The school foyer displays photos of all school leavers. All of them remember that for a misdeed a cross was supposed to appear on their photograph in the school gallery. Fortunately, there are no crosses and the school is proud of every graduate.

Ivan Ziaziun, director of the Pedagogical Academy’s Institute of Vocational Training Pedagogics and Psychology, told The Dayabout his meetings with Oleksandr Zakharenko: “He was a romantic and a realist at the same time. He behaved like a Don Quixote, who had learned Sancho Panza’s philosophy. He generated ideas and then implemented them himself. Oleksandr Antonovych was keenly aware of man’s need for freedom; he realized that children have to evolve in an atmosphere of freedom. It is wonderful that he was able to create such an environment in the school, where every child could feel that he was needed by his father and mother, his family, school, his village, and his people.”

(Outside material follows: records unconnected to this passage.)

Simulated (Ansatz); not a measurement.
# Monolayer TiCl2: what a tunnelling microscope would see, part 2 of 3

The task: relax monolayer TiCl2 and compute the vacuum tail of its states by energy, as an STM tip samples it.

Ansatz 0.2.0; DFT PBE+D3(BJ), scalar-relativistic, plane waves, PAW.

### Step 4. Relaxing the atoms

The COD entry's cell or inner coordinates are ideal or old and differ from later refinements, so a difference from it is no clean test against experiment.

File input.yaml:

Ziaziun recalls that he one summer he made an impromptu visit to Sakhnivka. When he drove up to the school, he found himself in a greenhouse; the number of blooming flowers was overwhelming. Three children ran up to say the principal wasn’t on the school grounds and that they were in charge of meeting all the guests and showing them the school, the museum, and the health complex. The children turned out to be efficient guides. Their comments were surprisingly adult-like. They seemed to know how things should be done in life and the way to live. “I saw children prepared to live independently,” notes Ziaziun.

The noted pedagogue’s experience is being carefully studied by scholars and teachers at many Ukrainian schools. The most valuable aspect of his pedagogical legacy, experts point out, is that he did not focus exclusively on educating children. Rather, he created an environment that constantly and unobtrusively influenced every pupil’s individuality.